YarnsandFibers News Bureau 2021-03-31 07:55:45 – USA

Anne James New York is a premium made-to-measure womenswear, which consciously uses sourced remnant fabrics from luxury fashion houses and textile mills. Anne Whiting's womenswear label, Anne James New York — seeks to re-define what constitutes waste in the fashion industry by creating exquisite, fashionable, and timeless garments from discarded and leftover materials.

Despite a global market context of garment overproduction, the label maintains its belief that custom-made clothes are the only way to make women feel beautiful, and that they will be enjoyed and worn for years. Each piece of the label is created with flexibility in mind, allowing it to easily transition from the workplace to the home to the soirée. Garments are made to order, reducing inventory and leading to a pressing need to reduce clothing waste. The designer works with clients on fabrics, suits, and colors after the order is being placed.

Our recent interaction with Ms. Anne Whiting, the founder and creative director of sustainable womenswear label, Anne James New York, shares her journey from using deadstock fabric to establish her made-to-measure womenswear label.

She is a sustainability enthusiast who creates designs using emerging technologies and upcycled fabrics. She also runs a blog with Kelly Madera called "An Inconvenient Wardrobe" which is a podium for ethical fashion. The recipient of the ReFashion Week 2020 Designer Award, AJNY is the new bespoke of womenswear—a new model of "less is more."

YnFx: What is the story behind the Anne James New York label?

James: I started by making capsule collections out of deadstock fabric, for small runway shows during NYFW, or pop-up shops curated to sustainable designers. But I realized that producing this pre-existing and later leftover inventory from each collection was actually a problematic repeat of traditional industry's excess that I'm trying to combat. So instead of making collections now, I focus on making custom clothes, per the measurements of each individual customer. I felt this was really the model we needed to return to in the name of "less" and non-disposable apparel, the idea being that if we have a few perfectly fitting pieces, we don't need to buy 100 new items a year in search of something that actually flatters us and that we actually love.

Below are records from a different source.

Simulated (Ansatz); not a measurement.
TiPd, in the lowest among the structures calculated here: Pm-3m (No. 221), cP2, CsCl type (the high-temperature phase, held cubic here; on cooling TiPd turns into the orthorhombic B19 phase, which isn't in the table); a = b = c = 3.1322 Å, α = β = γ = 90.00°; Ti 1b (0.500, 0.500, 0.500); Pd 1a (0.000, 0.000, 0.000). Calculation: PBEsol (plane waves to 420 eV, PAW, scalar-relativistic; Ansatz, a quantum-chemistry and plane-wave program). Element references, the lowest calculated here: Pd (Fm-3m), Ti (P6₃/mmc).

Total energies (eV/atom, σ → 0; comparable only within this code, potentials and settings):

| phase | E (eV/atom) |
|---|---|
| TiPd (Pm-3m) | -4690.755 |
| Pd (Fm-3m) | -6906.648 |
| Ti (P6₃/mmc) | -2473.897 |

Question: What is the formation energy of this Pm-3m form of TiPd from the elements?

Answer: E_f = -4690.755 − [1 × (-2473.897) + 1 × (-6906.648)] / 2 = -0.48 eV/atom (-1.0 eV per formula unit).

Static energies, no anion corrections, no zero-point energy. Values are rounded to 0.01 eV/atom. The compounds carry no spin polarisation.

YnFx: How big a role do designers play in leading the fashion and textiles industry closer to sustainability?

James: We definitely have a responsibility to make change where we can, to incorporate sustainable methods wherever possible. This can be so hard to do when at a bigger company, where there are deadlines and quotas etc. and you have to argue with a sourcing team in favor of paying for more expensive organic cotton, for example. Us smaller entrepreneur-designers have the chance to control our whole supply chain, so we can be examples of which sustainability-conscious practices larger companies might incorporate into their own work. It's starting to happen more and more, this trickle-up of grassroots sustainability. That's what will create some positive dents in a flawed global system.

YnFx: What is something you wish people knew about slow fashion?

James: In today's landscape of inexpensive convenience and product overload and way-too-frequent trends overhaul, I wish shoppers really understood the higher cost of doing fashion slowly. A hundred years ago, the way to get new clothes was to pick out a finely made fabric and have a dressmaker make something special. Eventually, off-the-rack shopping took off and didn't stop. Today, we're so used to this accessible volume that it doesn't inherently make sense to modern customers the concept of spending more money on fewer pieces. But that's what has to happen because ethical labor costs more, and good fabrics that last cost more, and smaller orders cost more.

YnFx: What’s the most challenging thing about running a sustainable business?

James: On the same note as above, it's challenging to promote the idea of less, but for a higher price. Also, it feels hypocritical to champion buying less while still marketing my own pieces. It's all sorts of contradictions. (But so is fashion, right? It's this wild industry making so many things we don't need, but all the marketing says we need it! And such beautiful clothes behind which are such ugly practices. But I digress.) We independent designers have to keep promoting our cause, to divert some market share and prove that better business can be good business, too. I think also it's challenging to receive funding for a business built on the principles of slow and small.

YnFx: What are the other aspects of sustainable fashion incorporated in your label?

James: Besides using up deadstock fabric, I'm also very curious to dismantle the need for excessive packaging. I use as little of it as possible, and actually, send pieces in reused packaging despite how unsightly it is. Beautiful branded packaging is such a part of a fashion shopping experience, but it's so wasteful. For AJNY, I have branded compostable and eco-certified stickers, bags, and tissue paper—but did you know those don't actually compost naturally in the trash? They need to be composted, and I think 99% of people don't actually have compost.

YnFx: How did you feel after winning the DSNY ReFashion Week Sustainable Fashion Award 2020?

James: Absolutely elated, really! So honored. It was validation that my designs represent a future that the whole city of New York - and beyond - could get behind. I think it's so exciting that ReFashion Week exists. There are so many amazing designers involved. I'm not really sure that it should have been a competition because everyone was so great, but of course, I was thrilled for another runway and for the exposure and support.

YnFx: What are the future goals of your brand?

James: I'd love for my brand to scale enough to prove that deadstock sourcing is a viable high-fashion sourcing option for the time being and to be able to support sourcing partners, artisans, and factories doing business ethically or innovatively, really working to disrupt and make a change. Further, I'd love it to expand to become a collective for more creatives who are designing with the uplifting of others and the environment in mind. A fashion company, but also a collaborative design platform that fosters opportunity and showcases the amazing work of others. Because sustainability and art really are team efforts.